Gianpaolo Arena, architect and photographer, develops research projects on social and documentary themes and environmental issues. The interest in architectural representation has oriented his attention towards architectural photography, urban landscape, the use of photography as a survey of the anthropized territory and towards relations of multiple identities that belongs and characterizes places and people. An important part of his photographic research is developed on modified landscapes in different companies, industrial sites and in the business world. Since 2010, he is editor of a magazine on international contemporary photography called:  “Landscape Stories” with which he coordinates photographic campaigns in the territory, workshops (Massimo Siragusa, Bruno Ceschel-SP, BH, Raimond Wouda, Valerio Spada, Francesco Jodice, Simon Roberts, Vincenzo Castella, Tre Terzi), editorial (Adolescence book, Gianluca Perrone “Balere”, Joël Tettamanti “Works 2001-2019” for BENTELI Verlag!) and exhibition projects (Photissima Festival Torino, 2012, Sifest 2014, 21er Haus, Vienna, 2014). Since 2013 he is the curator of the project “CALAMITA / À”, a platform of investigations and researches on the territories in Vajont. His project “My Vietnam” was presented at the photographic festival “ F4_an idea of photography” in Villa Brandolini, Pieve di Soligo TV in 2013 and during 2014 at the” Photography Festival” in Padova, at Galleria Anteprima d’Arte Contemporanea, Rome and at Fotografia Festival di Roma. In 2013 he participated at the “The 10th Sao Paulo Architecture Biennale”, Brazil with “Latitude Platform” organization. In 2015 he take part of the jury of Melbourne ‘Photobook Award’ and of ‘On Landscape Project’, Matèria in Rome. Teacher of Bitume residency.
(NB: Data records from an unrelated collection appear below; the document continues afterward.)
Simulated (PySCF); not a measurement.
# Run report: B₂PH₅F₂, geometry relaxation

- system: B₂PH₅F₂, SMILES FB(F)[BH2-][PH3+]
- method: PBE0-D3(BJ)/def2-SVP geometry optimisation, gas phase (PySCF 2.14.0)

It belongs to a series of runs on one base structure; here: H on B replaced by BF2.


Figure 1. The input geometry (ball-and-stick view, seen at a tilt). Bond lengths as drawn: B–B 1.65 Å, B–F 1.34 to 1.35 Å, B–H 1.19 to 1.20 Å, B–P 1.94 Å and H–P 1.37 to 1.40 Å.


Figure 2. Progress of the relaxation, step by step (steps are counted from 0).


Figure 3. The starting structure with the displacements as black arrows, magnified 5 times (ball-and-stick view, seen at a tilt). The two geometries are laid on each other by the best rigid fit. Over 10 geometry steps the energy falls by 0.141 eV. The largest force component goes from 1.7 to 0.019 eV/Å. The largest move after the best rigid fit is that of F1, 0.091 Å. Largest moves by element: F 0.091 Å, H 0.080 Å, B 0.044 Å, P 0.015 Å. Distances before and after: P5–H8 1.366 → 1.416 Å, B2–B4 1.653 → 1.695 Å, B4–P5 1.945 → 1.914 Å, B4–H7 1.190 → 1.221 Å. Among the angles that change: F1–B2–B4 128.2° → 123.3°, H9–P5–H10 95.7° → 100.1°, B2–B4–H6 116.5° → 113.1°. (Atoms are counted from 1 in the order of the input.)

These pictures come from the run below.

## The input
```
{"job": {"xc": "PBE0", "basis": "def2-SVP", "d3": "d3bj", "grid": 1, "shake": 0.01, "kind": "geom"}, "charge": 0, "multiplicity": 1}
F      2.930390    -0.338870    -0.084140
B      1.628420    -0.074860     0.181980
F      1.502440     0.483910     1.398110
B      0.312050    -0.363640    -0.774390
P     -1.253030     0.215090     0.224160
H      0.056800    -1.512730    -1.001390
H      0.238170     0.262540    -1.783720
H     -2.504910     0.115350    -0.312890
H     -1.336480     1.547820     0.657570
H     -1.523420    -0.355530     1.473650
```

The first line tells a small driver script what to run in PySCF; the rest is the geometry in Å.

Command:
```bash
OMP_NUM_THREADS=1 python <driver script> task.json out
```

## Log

A resurgent river that winds for about 100 kilometres, shaping springs, little lakes, marshy areas, peat-bogs. The main features of this river and lagoon territory often remain indistinct. The space is not only the background of an action but it often becomes the main character. The perception of it seems confused, indistinct and the limits of the visible become more noticeable. The river is repeatedly the object of other eyes, often the object turns into subject. The observer becomes landscape and vice versa. The eyes and the points of view multiply: landscapes only apparently deserted, landscapes not visible, but insistently visible, landscapes immersed in the fog where there is not a living soul to be seen but thousands of presences are heard. What we don’t see is always more important than what we see. No place looks like that place, every place is that place.